PITTSBURGH (AP) — Heath Miller paused for just a second to consider the question before breaking out into a small smile.
Yeah, it does seem good friend Ben Roethlisberger is still improving a dozen years into a tenure already better than most.
“I think it’s undeniably his team and his offense now,” Miller said. “I think the offense is tailored to his abilities.”
Ones that have been on display during the best start of his career. The 33-year-old Pittsburgh Steelers quarterback already has 720 yards passing through two weeks and was brilliant during last week’s 43-18 dismantling of San Francisco, ripping off big play after big play while throwing for three scores, including a touchdown and a two-point conversion to Miller.
“When we were younger we were more of a running team,” Miller said. “Now he’s our best player and the front office and coaching staff have tried to put players around him so that he can be who he is right now.”
And consider this: Roethlisberger put up those numbers without running back Le’Veon Bell, who caught 83 balls last season, and wide receiver Martavis Bryant, who is out two more weeks while serving a four-game suspension for violating the NFL’s substance abuse policy.
Bell will be back in the lineup against St. Louis, giving Roethlisberger and offensive coordinator Todd Haley another versatile option to a group that looked plenty potent without the All-Pro.
“He runs routes like he’s running the ball,” Roethlisberger said. “He’s really quick and hard to cover. He’s shifty and makes a lot of moves.”
So does Roethlisberger, though he’s no longer the player who seemed to enjoy the idea of holding on to the ball as the pass protection broke down around him, giving him a chance to produce order out of chaos.
Haley’s system gives Roethlisberger more freedom to call his own plays but that independence comes with a caveat: find a guy and get rid of it. When it works, as it did against the 49ers, the results can be breathtaking.
Pittsburgh scored six touchdowns on 52 plays, all on drives the Steelers worked exclusively out of the no-huddle hurry-up.
“When your quarterback is playing at such a high level, physically and mentally, that’s an edge that’s hard to duplicate, because the quarterback can get you in what the best possible play is,” Haley said. “He was doing it. He was making great decisions and then the necessary throws, and guys were making plays around him.”

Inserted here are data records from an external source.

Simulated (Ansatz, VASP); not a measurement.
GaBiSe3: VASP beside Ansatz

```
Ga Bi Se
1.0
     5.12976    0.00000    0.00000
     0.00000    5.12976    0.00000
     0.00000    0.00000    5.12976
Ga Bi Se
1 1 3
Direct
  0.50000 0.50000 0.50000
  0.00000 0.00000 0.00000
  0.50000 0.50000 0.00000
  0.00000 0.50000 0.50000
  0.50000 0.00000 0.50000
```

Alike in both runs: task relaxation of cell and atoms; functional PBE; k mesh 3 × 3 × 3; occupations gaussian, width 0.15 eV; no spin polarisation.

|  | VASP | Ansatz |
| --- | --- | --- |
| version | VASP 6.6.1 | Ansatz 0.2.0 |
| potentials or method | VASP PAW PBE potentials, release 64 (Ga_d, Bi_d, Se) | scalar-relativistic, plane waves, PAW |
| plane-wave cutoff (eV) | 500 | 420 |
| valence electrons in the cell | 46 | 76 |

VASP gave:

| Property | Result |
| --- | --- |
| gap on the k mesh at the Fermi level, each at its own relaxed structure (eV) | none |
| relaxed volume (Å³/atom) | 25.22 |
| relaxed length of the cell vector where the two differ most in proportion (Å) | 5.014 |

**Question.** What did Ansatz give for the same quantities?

It’s exactly what the Steelers had in mind when they signed Roethlisberger to a $100 million contract in March that will keep him in black and gold through the rest of the decade. He’s developed a deep rapport with All-Pro wide receiver Antonio Brown that might make them the best passing duo in the league and he’s worked diligently with the other skill position players.
Leading by 19 in the fourth quarter last Sunday, Roethlisberger took the snap and drifted to his right when the protection broke down. Markus Wheaton cut across the field and into Roethlisberger’s line of vision. Without truly setting his feet, Roethlisberger let fly a rainbow Wheaton chased down for a 48-yard gain. Two plays later, DeAngelo Williams scored for a third time and Pittsburgh was firmly in control.
St. Louis coach Jeff Fisher faced Roethlisberger regularly while coaching at Tennessee. The guy he’ll see standing in the shotgun on Sunday when Pittsburgh visits the Rams isn’t the same one who seemed to make it up as he went along a decade ago.
“His understanding, his anticipation, his ability to change things on the line of scrimmage, putting them in the best-case scenario on the line of scrimmage, he’s just matured,” Fisher said.
On the field and off. The married father of two is at a good place in his life. He and Haley have reached a level of understanding that makes whatever bumps they may have endured early in their relationship a distance memory.
The Rams and their active defensive front will provide a difficult test. Pittsburgh likely won’t start out in the no huddle, but if things bog down early, Haley won’t hesitate to turn to Roethlisberger and let him do his thing. That includes staying quiet on the headset.
“You don’t want to have him dealing with a distraction,” Haley said. “Like I said, when he’s playing mentally and physically like he was, let him go.”